Rivian in Talks to End Amazon Exclusivity & Expand Sales of its Electric Delivery Vans

Rivian, the electric vehicle (EV) manufacturer, is reportedly in talks with Amazon to end the exclusivity of their 2019 purchase agreement, allowing Rivian to boost its sales by courting other customers. Currently, Amazon is the exclusive buyer of Rivian’s electric delivery vans, with the retail giant ordering 10,000 vans this year, at the low end of a previously mentioned range, causing Rivian to be unhappy.

According to The Wall Street Journal, anonymous sources familiar with the matter claimed Rivian is unhappy that Amazon ordered fewer vehicles than expected, which has led the EV maker to seek other customers. As it stands, the Amazon pact remains a crucial component of Rivian’s finances, with the vans representing one-third of Rivian’s production volume.

The exact terms of the proposed changes haven’t been released, but the termination of the exclusivity clause would enable Rivian to boost its sales by seeking out other buyers. The talks with Amazon are ongoing, according to the sources.

In response to the reports, an Amazon spokesperson told Engadget that Rivian is still an “important partner” and that it still intends to buy 100,000 vans by 2030. Amazon’s representative also stated that the company wants “others to benefit” from Rivian technology, as having more electric delivery vehicles in service would ultimately benefit everyone.

The expansion of sales beyond Amazon would significantly boost Rivian’s output and provide greater financial stability as the company ramps up sales of its R1S SUV and R1T pickup, and works on its more affordable R2 line. Rivian made just 24,337 vehicles in 2022, making larger van orders important for Rivian’s financial health.

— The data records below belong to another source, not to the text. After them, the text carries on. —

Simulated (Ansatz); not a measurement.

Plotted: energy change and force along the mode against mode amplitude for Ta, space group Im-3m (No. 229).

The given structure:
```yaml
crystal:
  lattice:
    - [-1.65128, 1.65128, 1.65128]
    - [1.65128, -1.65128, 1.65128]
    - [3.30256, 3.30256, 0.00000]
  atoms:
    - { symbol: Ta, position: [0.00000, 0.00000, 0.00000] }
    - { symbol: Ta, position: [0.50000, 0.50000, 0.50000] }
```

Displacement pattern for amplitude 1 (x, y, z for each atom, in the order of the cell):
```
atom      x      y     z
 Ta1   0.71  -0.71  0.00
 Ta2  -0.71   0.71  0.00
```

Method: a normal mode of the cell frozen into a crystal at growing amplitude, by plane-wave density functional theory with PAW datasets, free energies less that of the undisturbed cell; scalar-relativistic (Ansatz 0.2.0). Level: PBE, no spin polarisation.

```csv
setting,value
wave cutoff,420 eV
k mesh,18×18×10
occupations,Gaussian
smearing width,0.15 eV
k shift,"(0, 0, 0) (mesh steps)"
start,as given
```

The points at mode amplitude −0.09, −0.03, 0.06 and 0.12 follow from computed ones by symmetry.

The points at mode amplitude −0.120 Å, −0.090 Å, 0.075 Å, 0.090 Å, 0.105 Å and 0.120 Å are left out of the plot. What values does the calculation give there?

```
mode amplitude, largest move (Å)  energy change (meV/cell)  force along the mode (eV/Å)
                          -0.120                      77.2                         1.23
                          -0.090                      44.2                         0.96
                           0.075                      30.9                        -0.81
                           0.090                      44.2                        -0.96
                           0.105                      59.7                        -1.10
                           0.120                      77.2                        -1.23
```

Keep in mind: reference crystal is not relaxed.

Rivian | Amazon Electric Delivery Vans

However, despite a large cash reserve, thanks in part to Amazon’s significant investment, Rivian is still struggling to reach profitability and has engaged in two rounds of layoffs over the past year to address a tough economy, rising costs, and shrinking access to funds. Therefore, there is pressure on the company to avoid future cutbacks, and improved sales will help on that front.